The Permian Basin was the big gainer among U.S. plays in the latest Baker Hughes Inc. rig count, released Friday (July 10). The basin added seven rigs to land at 239 for the week.

Meanwhile, four rigs left the Eagle Ford, leaving it with 102 active, and six rigs left the Williston Basin, leaving it with 71 active. Among states, Texas gained the most rigs, five, while North Dakota was the biggest loser, giving up six.

Louisiana lost one rig in the latest count to end at 72 running. While the Haynesville Shale in North Louisiana was flat at 27 active rigs, the Cotton Valley formation, which lies above the Haynesville and occurs in about a dozen parishes and eight East Texas counties, has been attracting more attention.

Louisiana Oil & Gas Association President Don Briggs said in a recent column that over the last year drilling in the Cotton Valley “has ramped up significantly compared to the last 10 years.” More than half of the rigs running in North Louisiana are targeting the Cotton Valley, he said.

The Cotton Valley has more liquids than the Haynesville, Briggs said, making it more profitable. The shallower play is also about 40% cheaper to drill and complete, according to operators.

Vertical drilling rigs made a strong return to the oil/gas patch in the latest Baker count, climbing by 13, according to the latest data from Baker Hughes Inc. released Friday (July 10). It was enough to give the U.S. count of active rigs a tiny nudge up by one and continue a recent climb back from the count’s June 19 level, which had set a multi-year low.

There were 863 rigs active in the United States, according to the latest count. The June 19 count was 857, which was the lowest since the count hit 845 for the week ending Jan. 17, 2003. The June 26 count had the number of active U.S. rigs at 859 (see Daily GPI, June 26).

While U.S. vertical rigs climbed to a total of 121 for the week, directional and horizontal rigs gave up nine and three, to end at 88 and 654, respectively. U.S. producers continued to favor oil, adding five oil rigs, over gas as two gas-directed rigs were benched. The North American count stood at 1,032 in the latest count after only recently breaching the 1,000 level (see Daily GPI, July 2). Canada added 30 rigs, according to the latest count.

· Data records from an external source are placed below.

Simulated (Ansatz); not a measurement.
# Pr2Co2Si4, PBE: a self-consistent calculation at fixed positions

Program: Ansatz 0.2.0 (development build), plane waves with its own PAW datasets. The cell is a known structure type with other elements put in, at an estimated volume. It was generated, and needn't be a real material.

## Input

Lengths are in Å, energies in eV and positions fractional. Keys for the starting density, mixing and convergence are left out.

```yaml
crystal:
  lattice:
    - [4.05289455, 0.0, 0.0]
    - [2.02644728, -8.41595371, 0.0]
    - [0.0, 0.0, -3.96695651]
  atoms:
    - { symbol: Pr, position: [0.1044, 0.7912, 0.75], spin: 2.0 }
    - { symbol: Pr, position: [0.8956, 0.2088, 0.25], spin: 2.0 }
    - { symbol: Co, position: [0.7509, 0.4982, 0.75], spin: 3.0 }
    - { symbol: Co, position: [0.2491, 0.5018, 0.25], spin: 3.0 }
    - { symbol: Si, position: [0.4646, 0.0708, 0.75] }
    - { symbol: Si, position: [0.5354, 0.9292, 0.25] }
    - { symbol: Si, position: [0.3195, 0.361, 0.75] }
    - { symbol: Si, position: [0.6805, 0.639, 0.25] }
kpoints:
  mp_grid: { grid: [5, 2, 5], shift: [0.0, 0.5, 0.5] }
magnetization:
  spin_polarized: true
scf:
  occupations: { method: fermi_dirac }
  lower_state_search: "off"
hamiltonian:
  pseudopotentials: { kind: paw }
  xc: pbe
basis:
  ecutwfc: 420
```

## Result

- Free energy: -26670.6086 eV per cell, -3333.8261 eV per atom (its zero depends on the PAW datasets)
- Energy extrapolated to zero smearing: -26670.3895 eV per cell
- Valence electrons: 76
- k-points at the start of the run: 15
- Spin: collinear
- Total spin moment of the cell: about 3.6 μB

The fact that the oil-directed rig count is still way off from where it was not that long ago should put a dent in associated natural gas production, “…but that is not likely to be enough to materially firm up North American prices, in our view,” BMO Capital Markets analysts said in a note Tuesday. They’re calling for natural gas prices to be rangebound at $2.25-3.00/Mcf. The outlook for crude is also rangebound at $55-65/bbl for Brent and $50-60 for WTI, BMO said.